How to get there by train: Bruges is a convenient train ride away from Antwerp, Brussels, Liege, and Oudenaarde. There are also trains from further afield, including Paris.


4. San Gimignano, Italy 

The Italian city of Siena may be one of Italy’s most iconic medieval centres, but if you are after a smaller, more romanticized town then head to the nearby San Gimignano. This small village sits proudly atop a Tuscan hill. Although it is frequented by camera-touting tourists, it still maintains much of the charm and appeal that made it famous in the first place. You will find 14 towers, a bustling town square, and hundreds of medieval photo opportunities.


How to get there by train: There is no direct train to San Gimignano. You can catch a train to nearby Siena from most major Italian cities. From there, you can get an easy bus connection to San Gimignano.


5. Monsanto, Portugal 

Portugal is no stranger to quaint medieval towns. The small town of Obidos is possibly the most accessible from Lisbon, but the hilltop village of Monsanto is truly unique. You will find it in the hills of Northern Portugal. Although much of the castle and walls have been reduced to ruins, there is an alluring appeal thanks to the medieval rock houses that still exist to this day. Time a visit in May to get the full medieval experience during the Festa das Cruzes. 

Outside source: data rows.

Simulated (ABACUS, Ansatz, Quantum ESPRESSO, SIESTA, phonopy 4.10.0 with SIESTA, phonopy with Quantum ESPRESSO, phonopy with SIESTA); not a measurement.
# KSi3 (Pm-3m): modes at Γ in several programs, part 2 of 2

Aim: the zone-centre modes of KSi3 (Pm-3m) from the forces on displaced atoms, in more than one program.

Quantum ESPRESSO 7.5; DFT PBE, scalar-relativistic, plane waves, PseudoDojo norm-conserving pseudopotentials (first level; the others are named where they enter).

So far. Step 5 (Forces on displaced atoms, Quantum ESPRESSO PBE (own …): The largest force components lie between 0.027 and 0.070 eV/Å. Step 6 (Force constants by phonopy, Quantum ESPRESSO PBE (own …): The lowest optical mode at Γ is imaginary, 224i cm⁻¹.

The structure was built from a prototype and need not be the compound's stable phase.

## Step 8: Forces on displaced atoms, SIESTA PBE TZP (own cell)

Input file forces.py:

How to get there by train: Take the train from either Porto or Lisbon to Castelo Branco, and then connect to Monsanto. 


6. Gruyeres, Switzerland 

You will recognize the name from the cheese, and then never forget this Swiss village for its sublime views and absorbing alpine atmosphere. Many people consider this the gateway to the Swiss Alps, and the quiet pedestrianized streets and classic Swiss architecture are instantly calming. It also has an intriguing medieval history. Its popular castle houses a museum that will provide you with fascinating insight into its origins.


How to get there by train: There are regular train connections to Gruyeres from several Swiss and international cities, including Geneva which is just two hours away. The Chocolate Train also passes through the region.


7. Hallstatt, Austria 

Hallstatt lost many of its medieval buildings back in a disastrous fire in the mid-1700s. But this spectacular town has lost none of its beauty and historical charm. It stretches out along a narrow strip of land on the shores of Lake Hallstatt. The natural beauty of the surrounding region perfectly matches the typical Hallstatt style houses and iconic buildings that survived the fire. The notable Rudolfsturm, built at the end of the 13th century to protect the salt mines, still stands.


How to get there by train: You can reach Hallstatt by train from both Salzburg and Vienna. If arriving by train from Salzburg, you will need to take a short ferry ride across the lake.


8. Oviedo, Spain 

This small Spanish medieval city has it all ― churches, fountains, monasteries, impressive views, and fascinating architecture. It also happens to be the capital of the Asturias region, and is a UNESCO World Heritage Site. This means that the buildings are beautifully preserved and looked after, and much of the quaint medieval atmosphere still remains.


How to get there by train: You can easily reach Oviedo from Madrid or Valladolid by train.


Even if you are not captivated by medieval history, there is something special about walking the streets of a town or village that is hundreds of years old, and still feels that way. While there are dozens of beautiful examples of medieval towns throughout the continent, these are particularly beautiful and easy to reach with a Global Pass.